Anima Dulcis stands out as somewhat unique for a gourmand fragrance. There’s an element of sweetness here, just as you’d expect from a scent based around cocoa and vanilla. But Anima Dulcis is also savory, and even a touch bitter. That’s quite a few scent profiles to pack into one composition, but luckily it’s done here with a careful touch (or a careful nose) as Anima Dulcis is never overpowering. I get average sillage from this, which I think is just about right, anything more would be too much.
The immediate opening here is quiet on me. I sense a general bouquet of spices, but no one note stands out. Anima Dulcis takes its time, but I’ve learned it’s worth the wait. After about half an hour, it heats up very nicely. The chilli gives off an aromatic kind of heat, giving you a nice little bit of projection. I also detect a touch of cumin, although it’s not listed as a specific note.
I have to admit the fragrance is a little bit sweaty at this point, but this is where the bitter dark chocolate effect comes in. I absolutely love dark chocolate, so I really enjoy this aspect of the fragrance even though it’s not the typical creamy hot cocoa vibe that gourmand scents usually go for. And a bonus is that the bitterness has a drying effect, keeping the composition from becoming too humid-sweaty and veering into body odor territory. As a result, Anima Dulcis doesn’t read as a hugely animalic fragrance to me. Rather, the dirtiness here comes off as earthy, like rich soil. I suppose it’s the effect of the spicy/savory influences.

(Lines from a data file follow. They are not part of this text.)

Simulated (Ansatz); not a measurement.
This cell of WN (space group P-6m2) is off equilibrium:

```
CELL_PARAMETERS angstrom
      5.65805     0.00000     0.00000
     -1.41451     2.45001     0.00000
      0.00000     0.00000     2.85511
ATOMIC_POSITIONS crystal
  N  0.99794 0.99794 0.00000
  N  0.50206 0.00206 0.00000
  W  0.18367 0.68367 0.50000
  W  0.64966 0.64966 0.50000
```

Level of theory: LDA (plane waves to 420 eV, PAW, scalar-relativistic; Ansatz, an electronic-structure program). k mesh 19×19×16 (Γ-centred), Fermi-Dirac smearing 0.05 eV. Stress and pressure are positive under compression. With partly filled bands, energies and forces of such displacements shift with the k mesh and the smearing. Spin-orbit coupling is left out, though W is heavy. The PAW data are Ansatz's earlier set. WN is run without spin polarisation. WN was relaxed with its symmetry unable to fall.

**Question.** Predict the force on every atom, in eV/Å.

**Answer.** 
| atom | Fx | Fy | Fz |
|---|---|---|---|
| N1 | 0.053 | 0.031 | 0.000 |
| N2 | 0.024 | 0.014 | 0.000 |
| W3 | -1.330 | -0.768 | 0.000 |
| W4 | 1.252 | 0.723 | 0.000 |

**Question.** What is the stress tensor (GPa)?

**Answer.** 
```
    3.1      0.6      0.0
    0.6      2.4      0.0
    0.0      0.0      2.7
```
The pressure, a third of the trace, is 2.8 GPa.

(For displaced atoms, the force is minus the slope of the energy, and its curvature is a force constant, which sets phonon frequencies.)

The dry down here is typical of sweet gourmands, with rich vanilla coming to the fore of the composition. It’s warm, appealing, and very cozy. Just a tinge of sweat lingers, and it’s a little bit leather-infused (perhaps this is the animalic effect?). Unfortunately for such a packed fragrance, Anima Dulcis doesn’t last much beyond five hours on me. But it’s a delicious journey while it lasts.
Above all, I appreciate the complexity at work in this perfume. You could easily classify Anima Dulcis as part of the Oriental fragrance family, because of the spice and the vanilla base. But there is more going on here, and I admire Anima Dulcis for stretching the boundaries of what we might consider a typical gourmand, and especially for being different than a typical chocolate perfume. I also like the way it takes time to heat up upon contact with the skin, as though Anima Dulcis needs a little time to get to know you before revealing aspects of its personality. It all comes together to make the wearing of this perfume a fascinating, challenging, and intensely personal experience.